On a frigid December day nearly 340 years ago, two dozen Russian soldiers shuffled out of a fort on the north bank of the Amur River. Stranded thousands of miles from Moscow, the hungry and humiliated men were the only survivors of a Russian expedition many orders of magnitude larger, which was all but annihilated over a year of intermittent Chinese sieges.
In 1689, the defeated Russians signed a treaty with the Qing Empire relinquishing many of their Far Eastern claims. When emissaries of Russian regent Sophia Alekseyevna – half-sister of the future Peter the Great – and the Kangxi Emperor initialed that document, New York and Boston were muddy colonial trading posts. Washington, DC didn’t exist at all; the founders of the republic whose capital it would become were not born for another two generations.
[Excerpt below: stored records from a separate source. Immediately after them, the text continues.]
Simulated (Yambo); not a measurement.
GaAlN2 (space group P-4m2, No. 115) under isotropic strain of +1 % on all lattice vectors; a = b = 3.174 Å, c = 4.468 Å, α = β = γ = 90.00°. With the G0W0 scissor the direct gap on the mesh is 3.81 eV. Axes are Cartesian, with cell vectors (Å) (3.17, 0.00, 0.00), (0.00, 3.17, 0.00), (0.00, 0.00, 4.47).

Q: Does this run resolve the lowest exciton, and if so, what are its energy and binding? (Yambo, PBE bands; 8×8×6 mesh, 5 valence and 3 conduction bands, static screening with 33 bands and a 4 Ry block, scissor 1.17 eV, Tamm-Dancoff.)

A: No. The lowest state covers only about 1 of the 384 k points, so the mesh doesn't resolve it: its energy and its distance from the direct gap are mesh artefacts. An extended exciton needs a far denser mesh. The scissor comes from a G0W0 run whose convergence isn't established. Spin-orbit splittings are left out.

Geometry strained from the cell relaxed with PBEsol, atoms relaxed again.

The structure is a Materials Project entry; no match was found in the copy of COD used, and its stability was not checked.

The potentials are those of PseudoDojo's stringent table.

I say all this to appeal to Americans commenting on Russia-China relations: some humility, please.
During his first months back in office, President Donald Trump has run a Russia-friendly foreign policy under the pretext of peeling Moscow away from China. Both critics and defenders of this approach have described it as a “reverse Nixon,” a reference to Richard Nixon’s 1972 opening to communist leader Mao Zedong, which split Red China from the USSR. It is bound to fail.
The American nation is a young one. The citizens of this country possess many admirable qualities, but a deep awareness of history is not one of them. Those of us who grew up in the Soviet Union or China had history drilled into our brains—a highly skewed version of events, to be sure, but we had a sense of where we came from.
Nixon’s China moment was an impressive coup for US foreign relations in its day. But it was more a tactical ploy in the context of the Cold War than a strategic realignment. Nixon’s successors failed to build upon his engagement with Beijing. Perhaps they never really could have. Without significant democratic change in China, a political relationship between an authoritarian PRC and a free USA would always rest on flimsy foundations, with both sides awkwardly skirting a clash over Taiwan, North Korea, or human rights violations. The same can also be said for a hypothetical US-Russia alliance.
The Nixon-Mao honeymoon was also a vanishingly brief blip in a long history. Russia and China have been bound together in a parasitic relationship for hundreds of years. In the seventeenth century, China eclipsed Russia. Another set of treaties in 1858 and 1860 saw the tables turn. Russia recovered the territories it ceded in 1689 and then some, joining a host of other imperial powers in the partition of a sickly China. Russia would eclipse China for the next century. Since 1991, China has resumed its senior role in the relationship, drawing Russia closer from a position of strength. So tight was the embrace by the beginning of the last decade that my late friend Boris Nemtsov quipped that Vladimir Putin was a Chinese spy.
A Cold War-era map showing the evolution of the border between China and the USSR/Russia. The red line is the border set by the 1689 Treaty of Nerchinsk. The tan area is the territory ceded to Russia by China under the 1858 Treaty of Aigun. The red area is the territory ceded to Russia by China under the 1860 Convention of Peking.
Nevertheless, this arrangement works for both sides. The Kremlin has a powerful enabler for its aggression in Ukraine. China gets both a lackey to do its dirty work wreaking havoc in the West and a pliant neighbor on one of its longest borders. Accordingly, Russia will not flip to the American camp absent a sharp U-turn on US foreign policy that likely goes beyond even what Trump’s Republican Party might entertain.
And if Trump’s “reverse Nixon” had legs, the Chinese would not let Russia go so easily. When Xi visited Moscow last week, he was there to squeeze Putin for loyalty. Both dictators are keenly aware that the thinly-defended Amur River basin has not always been Russian territory and that Vladivostok is not an ancient Russian city. In fact, to tourists and businesspeople coming from China, it isn’t Vladivostok at all, but Haishenwai. When I visited Irkutsk in 2005, a local wryly lamented that those Chinese visitors were crossing the border in small groups of 100,000 each. In the intervening twenty years, the Chinese presence in Moscow’s Far East possessions has grown apace. Meanwhile, socio-economic decay, and, more recently, aggressive military conscription for the Ukrainian meatgrinder, have sapped the Russian population there.
America is still the world’s foremost power. But Trump’s attempt to break up Russia and China isn’t shrewd diplomacy. It simply places the United States at the bottom of a Chinese-dominated food chain. The contradictions of going hard on China while going soft on Russia are becoming clear as Xi keeps Moscow firmly in Beijing’s orbit.
US resources would be better organized in service of assembling a grand coalition to confront the China-Russia axis rather than trying vainly to co-opt it.